Head of Project Group (2000-2012)
Legal pluralism, dispute management, property, social security, water rights, law and space, human rights, law and development, law and governance, decentralisation, transnational dimensions of law
West Sumatra, Moluccas, Nepal, the Netherlands
I grew up in the Netherlands, where I received my education. After finishing my law degree in Amsterdam I moved to Zurich together with Franz von Benda-Beckmann. While preparing for an anthropological study of dispute management in West Sumatra, Indonesia, I worked as an assistant in the sociology of law at the University of Zurich. In 1984 I received my PhD at the University of Nijmegen. In 1977, we moved to the Netherlands, where I first worked at the University of Leiden, then taught for a while in Wageningen, and in 1982 took a position in the anthropology and sociology of law at the Faculty of Law at Erasmus University Rotterdam, where I later received a personal professorship in the anthropology of law in 1998. It was in Rotterdam that I developed my interest in social security. 1985-1986 Franz and I carried out research in the Moluccas on social security under conditions of legal pluralism and we developed larger research programs on social security in Rotterdam and Wageningen. In 1990, I continued my research on issues of social security and emancipation among Moluccan women in the Netherlands. In my collaboration with Wageningen I also developed my interest in law and natural resources, in particular water. Over a period of ten years, Franz and I supervised research on water rights in Nepal. My work on the Dutch Advisory Council of International Affairs stimulated interest in human rights and law and development.

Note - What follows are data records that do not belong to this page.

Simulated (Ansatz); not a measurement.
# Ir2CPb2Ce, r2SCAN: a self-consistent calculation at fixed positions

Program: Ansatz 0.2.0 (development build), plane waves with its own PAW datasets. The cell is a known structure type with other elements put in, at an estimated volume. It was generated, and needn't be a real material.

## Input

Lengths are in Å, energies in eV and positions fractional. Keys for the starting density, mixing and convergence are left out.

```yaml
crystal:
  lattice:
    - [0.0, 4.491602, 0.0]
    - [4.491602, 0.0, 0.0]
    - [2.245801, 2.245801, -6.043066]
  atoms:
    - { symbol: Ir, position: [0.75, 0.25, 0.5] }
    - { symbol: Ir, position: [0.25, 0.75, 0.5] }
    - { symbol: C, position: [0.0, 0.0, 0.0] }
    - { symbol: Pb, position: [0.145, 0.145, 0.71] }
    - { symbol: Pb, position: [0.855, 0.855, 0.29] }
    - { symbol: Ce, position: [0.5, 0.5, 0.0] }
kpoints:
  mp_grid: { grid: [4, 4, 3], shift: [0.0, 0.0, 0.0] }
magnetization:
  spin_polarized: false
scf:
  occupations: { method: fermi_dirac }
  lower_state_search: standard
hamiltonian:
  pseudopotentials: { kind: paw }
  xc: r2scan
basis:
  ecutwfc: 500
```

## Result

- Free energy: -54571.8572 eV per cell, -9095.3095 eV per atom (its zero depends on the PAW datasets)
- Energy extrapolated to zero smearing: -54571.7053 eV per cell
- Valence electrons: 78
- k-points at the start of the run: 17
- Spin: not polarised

In summer 2000 we moved to the MPI in Halle, which provided us with the wonderful opportunity to develop the field of anthropology of law from a comparative perspective with a group of dedicated legal anthropologists, building on our earlier interests and developing them into new directions. We organized a number of conferences exploring central theoretical issues in the anthropology of law, such as power, mobility, space, transnationalization, and disorder, which culminated in several edited volumes. With the research group we explored transnational dimensions of law, property and social security and religious dimensions of law.
To establish close links and cooperation with the two closest universities, I was appointed as an honorary professor at Leipzig University and at the Martin Luther University in Halle.
The beginning of our work at the MPI coincided with great political change in Indonesia after the fall of the Suharto regime. We decided to take this opportunity to start long term research on the process of decentralization in West Sumatra. We wrote a book on this research, setting the more recent developments in a deeper historical perspective with a focus on the changing relationships among the three major normative orders of the state, Islam, and adat. The book appeared 2013 with CUP, a few months after the untimely decease of Franz. When the new Department Law and Anthropology was established, Franz and I moved to the Netherlands in 2012.
As an associate of MPI I have continued to pursue my academic interests, supervising PhD students and participating in the Max Planck research school REMEP, and in close collaboration with the Van Vollenhoven Institute for Law and Governance at Leiden University. Currently I participate in a research group at the ZIF (Centre for Interdisciplinary Studies) in Bielefeld on "Kinship and Politics: Rethinking a conceptual split and its epistemic implications in the Social Sciences".